The Life & Works of Jon Juarist

Jon Juaristi is a Spanish poet, novelist, essayist and translator who writes in both the Spanish language and the Basque language. Originally starting off as a Basque separatist when he was young, he has since changed his political viewpoint so much so that he is now a complete Spanish nationalist.

Jon Juaristi - Life

Jon Juaristi was born in the city of Bilbao in 1951 as the oldest of 7 children. His family was made up of middle class Basque nationalists. He studied in the San Nicolás school of Bilbao and then later, after a change of residence due to the work related motives of his father, he studied at the first Opus Dei school in Lejona, Vizcaya. At 11 years of age, Jon Juaristi began to study the Basque language for his own interest. However, as his parents didn't speak it, he decided to leave his family at the age of 13 to go and live with his paternal grandparents.

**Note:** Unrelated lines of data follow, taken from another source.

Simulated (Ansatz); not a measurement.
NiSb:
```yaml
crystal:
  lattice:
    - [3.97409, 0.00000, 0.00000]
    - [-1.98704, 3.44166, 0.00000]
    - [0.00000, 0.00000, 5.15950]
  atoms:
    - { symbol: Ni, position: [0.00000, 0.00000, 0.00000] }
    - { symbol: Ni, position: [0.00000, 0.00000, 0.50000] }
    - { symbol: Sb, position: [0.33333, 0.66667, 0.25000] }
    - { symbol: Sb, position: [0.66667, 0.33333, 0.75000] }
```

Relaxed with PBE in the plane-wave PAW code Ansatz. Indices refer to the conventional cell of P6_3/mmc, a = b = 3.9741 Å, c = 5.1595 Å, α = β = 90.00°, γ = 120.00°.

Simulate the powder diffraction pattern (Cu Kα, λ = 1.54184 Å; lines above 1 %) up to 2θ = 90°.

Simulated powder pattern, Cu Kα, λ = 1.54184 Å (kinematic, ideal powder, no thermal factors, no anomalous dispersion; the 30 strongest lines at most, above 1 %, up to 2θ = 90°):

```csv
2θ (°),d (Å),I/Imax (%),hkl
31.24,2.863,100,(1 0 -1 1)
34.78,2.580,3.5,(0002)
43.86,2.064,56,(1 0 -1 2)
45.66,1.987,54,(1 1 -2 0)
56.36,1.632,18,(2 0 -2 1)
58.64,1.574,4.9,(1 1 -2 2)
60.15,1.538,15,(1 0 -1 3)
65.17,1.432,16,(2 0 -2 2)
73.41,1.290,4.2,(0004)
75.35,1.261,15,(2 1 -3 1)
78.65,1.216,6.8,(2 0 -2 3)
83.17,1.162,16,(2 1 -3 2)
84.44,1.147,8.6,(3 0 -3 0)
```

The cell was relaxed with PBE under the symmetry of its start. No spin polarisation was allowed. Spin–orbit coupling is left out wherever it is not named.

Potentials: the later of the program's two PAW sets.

At the age of 16 he joined the Basque separatist group ETA, due to the influence of his cousin who formed part of a support unit for the organization, as well as after having read the book Vasconia: análisis dialéctico de una nacionalidad by Federico Krutwig.

As a teenager, during the latter years of the 1960s, Jon Juaristi participated in an emerging ETA, in which his most noteworthy action was to put ETA in contact with the Carlist circles who were against the Franco regime. By the time he was he in university, he was part of a minority and worker split from ETA, called ETA VI Asamblea. This group later fused with the Trotskyite Revolutionary Communist League in 1973.

Known to the police, Jon Juaristi decided to leave his hometown to go and study in Sevilla where he read Roman Philosophy, returning later to complete his doctorate in the University of Deusto. However he was expelled from the university for being a 'troublemaker' in 1972, but was allowed to return a year later. During this period, Juaristi spent a considerable amount of time in prison.

In 1974 he left the Revolutionary Communist League and his extreme left ideology, moving away almost completely from political activities. He began his professional life as a teacher at a Basque language primary school, and then later as a Spanish school teacher.

In 1980, he joined the Spanish Communist Party at the time when it was in the unification process with Euskadiko Ezkerra, giving rise to a new social-democratic group that actively rejected violence. However, 6 years later, Jon Juaristi abandoned the party, joining the socialist party, PSOE, in 1987 instead.

Jon Juaristi - Works

The poetry written by Jon Juaristi was heavily influenced by the work of the Basque poet and good friend to Juaristi, Gabriel Aresti, as well as the Spanish language work of the Basque writers, Miguel de Unamuno and Blas de Otero. He also picked up the irony of the Anglo-American poet and essayist, Wystan H.Auden.

His poetry particularly developed when he was part of the vanguard literary group called Pott from 1978 to 1983, alongside other writers such as Bernardo Atxaga, Joseba Sarrionandia and Ruper Ordorika.

Juaristi mainly wrote in the style of poetry that was later called poesía de la experiencia or Nueva sentimentalidad, although it has to be said that he was one of the movement's more individualist writers. He often writes about the era of Bilbao that he experienced during his childhood and youth. His poems can often end up having a bitter, disenchanted yet urban and intelligent tone.

In terms of his poetic form, intertextuality, irony, prose, daily life, and word games and puns, are recurring features in Jon Juaristi's poetry. He often alternates the classic strophes with free verse, always in search of a conversational and uneven style.

Among some of the poetry collections that Jon Juaristi has written, we can find Diario de un poeta recién cansado (1986), Arte de marear (1988), Los paisajes domésticos (1992), Mediodía (1993), Tiempo desapacible (1996), and Viento sobre las lóbregas colinas (2008).

Jon Juaristi also writes a large amount of other works in different genres including essays and novels. In recognition of his various contributions to the world of Spanish poetry and literature, Juaristi has received a number of prizes including the Premio Nacional de Literatura in 1988, the Premio Nacional de Ensayo in 1988, and the Premio Azorín de Novela in 2007.